Reporting Partnership Profit and Loss


Shaking hands symbolThis blog is primarily focused on sole proprietors.  However, there are occasions when writers, authors, illustrators and literary agents will want to form a partnership for a one-time event or for a specific set of activities when additional talent (and investment) are needed to provide a synergistic result.   For that reason, I will post some key information regarding partnership accounting and taxation.

First, and foremost, you need a written partnership agreement that covers the role and responsibility of each partner.  There are numerous issues to cover regarding the management of the partnership as well as the profit/loss allocation formula to each partner that should be covered in the partnership agreement.  You will want to engage an attorney to prepare this document for your specific circumstances and avoid “instant online partnership agreements” where one-size does not fit all. You should also have your personal attorney review the document before you sign it.  He or she can explain any part of the agreement you do not fully understand before you sign it.

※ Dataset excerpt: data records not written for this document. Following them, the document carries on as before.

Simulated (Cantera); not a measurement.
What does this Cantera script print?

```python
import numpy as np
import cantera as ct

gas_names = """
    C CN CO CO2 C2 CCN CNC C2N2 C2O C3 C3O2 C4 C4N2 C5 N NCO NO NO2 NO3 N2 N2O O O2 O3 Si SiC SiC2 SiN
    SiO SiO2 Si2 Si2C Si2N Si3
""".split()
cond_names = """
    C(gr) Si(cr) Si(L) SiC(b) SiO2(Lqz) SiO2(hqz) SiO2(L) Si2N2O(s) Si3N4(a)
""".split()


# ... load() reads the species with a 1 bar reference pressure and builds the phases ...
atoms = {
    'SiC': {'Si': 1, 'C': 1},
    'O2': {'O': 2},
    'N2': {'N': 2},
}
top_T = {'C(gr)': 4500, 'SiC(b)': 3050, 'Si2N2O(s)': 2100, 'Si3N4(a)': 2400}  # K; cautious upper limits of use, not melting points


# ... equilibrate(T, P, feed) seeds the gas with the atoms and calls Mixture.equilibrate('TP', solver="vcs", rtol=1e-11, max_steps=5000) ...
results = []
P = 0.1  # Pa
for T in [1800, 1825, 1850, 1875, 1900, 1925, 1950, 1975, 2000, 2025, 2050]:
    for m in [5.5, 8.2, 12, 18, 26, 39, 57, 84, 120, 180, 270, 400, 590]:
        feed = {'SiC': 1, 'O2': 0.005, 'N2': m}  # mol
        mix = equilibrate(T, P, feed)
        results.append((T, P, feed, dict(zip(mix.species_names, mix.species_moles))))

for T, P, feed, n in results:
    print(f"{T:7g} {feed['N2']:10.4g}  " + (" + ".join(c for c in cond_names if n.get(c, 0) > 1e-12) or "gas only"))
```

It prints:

Reporting Partnership Profit and Loss

A partnership files Form 1065.   Form 1065 reports the overall partnership profit or loss and also each partner’s share of that profit/loss using attached Schedule K-1 forms (copies of the Schedule K-1 are also sent to each partner to report their share on their personal return). The partnership pays no tax on partnership income at the partnership level; each partner reports his or her share of partnership profit or loss and special deductions and credits and any distributions received from the partnership (if any), as shown on Schedule K-1.

Each partner will report his or her share of the partnership profit or loss for the partnership year that ends in their tax reporting year.  If the partner and the partnership are on a calendar-year basis, the partner reports his or her share of the 2012 partnership profit or loss on their 2012 personal income tax return.  If the partnership is on a fiscal year ending June 30, for example, and the partner reports on a calendar year, the partner reports on his or her 2012 return their share of the partnership profit or loss for the whole fiscal year ended June 30, 2012–that is, partnership profit or loss for the fiscal year July 1, 2011 through June 30, 2012.

Health Insurance Premiums

A partnership that pays premiums for health insurance for partners has a choice.  It may treat the premium as a reduction in distributions to the partners.  Alternatively, it may deduct the premium as an expense and charge each partner’s share as a guaranteed salary payment taxable to the partner.  The partner reports the guaranteed payment shown on Schedule K-1 as nonpassive income on Schedule E and may deduct 100% of the premium on Line 29, Form 1040, as an above-the-line deduction from gross income.

Guaranteed Salary

A guaranteed salary that is fixed without regard to partnership income is taxable as ordinary wages and not as partnership earnings.

Self-Employment Tax

As a general partner, you pay self-employment tax on your net partnership income, including guaranteed salary and other guaranteed payments.   Limited partners do not pay self-employment tax, unless guaranteed payments are received.